As I write this on Thursday, November 3, 2022, True the Vote’s Catherine Engelbrecht and Gregg Phillips have been in jail since Monday morning, sent there by the judge presiding over a defamation case against them in a Houston, Texas courtroom.
Even though Konnech CEO Eugene Yu was arrested on October 4 by Los Angeles County prosecutors and charged with stealing his clients election worker data and sending it illegally to China, Konnech is continuing to pursue this defamation case against True the Vote.
But are these court hearings still about supposed defamation or has this lawsuit become a vehicle for something else?
Konnech makes the following claims in its defamation lawsuit:
- That True The Vote defamed Konnech and its founder, CEO Eugene Yu, by claiming that the election software company was taking client’s election-related data and storing it outside of the United States in China. Konnech has stridently represented to the court in official filings and affidavits that none of its client’s data is stored anywhere outside of the US. In fact, Konnech maintains in its lawsuit that all clientele data is kept only on secure servers inside the US.
- That Gregg Phillips and his team hacked their way into a server located somewhere in China that by some arcane act of sorcery had 1.8 million US poll worker’s personal identification information that apparently came from Konnech.

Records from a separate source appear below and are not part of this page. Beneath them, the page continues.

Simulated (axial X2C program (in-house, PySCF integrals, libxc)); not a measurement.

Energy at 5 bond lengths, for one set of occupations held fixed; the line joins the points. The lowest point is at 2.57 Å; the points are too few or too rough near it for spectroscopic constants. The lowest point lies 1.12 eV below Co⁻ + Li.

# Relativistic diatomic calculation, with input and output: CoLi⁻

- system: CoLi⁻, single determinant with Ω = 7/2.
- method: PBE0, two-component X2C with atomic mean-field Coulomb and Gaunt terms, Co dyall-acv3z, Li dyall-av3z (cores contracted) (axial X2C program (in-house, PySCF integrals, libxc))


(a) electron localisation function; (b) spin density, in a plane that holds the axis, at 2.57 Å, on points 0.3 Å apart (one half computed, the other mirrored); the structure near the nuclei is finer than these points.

- That Phillips and his team stole key data off this Chinese server and still have not returned all the purloined data they are not contractually allowed to possess.
Federal District Judge Kenneth Hoyt appears to be far more interested in helping Konnech track down the identities of all involved in exposing the company’s massive contract fraud involving it’s client’s election data than he is in properly deciding if its defamatory for True the Vote to claim Eugene Yu did what LA County officials just arrested and charged him for doing.
One of the most stunning aspects of this case is how the judge seems to have instantly accepted without question or evidence Konnech’s version of events from the very start and has pro-actively taken steps to counter any attempt by the defendants to prove the falsity of Konnech’s representations to him.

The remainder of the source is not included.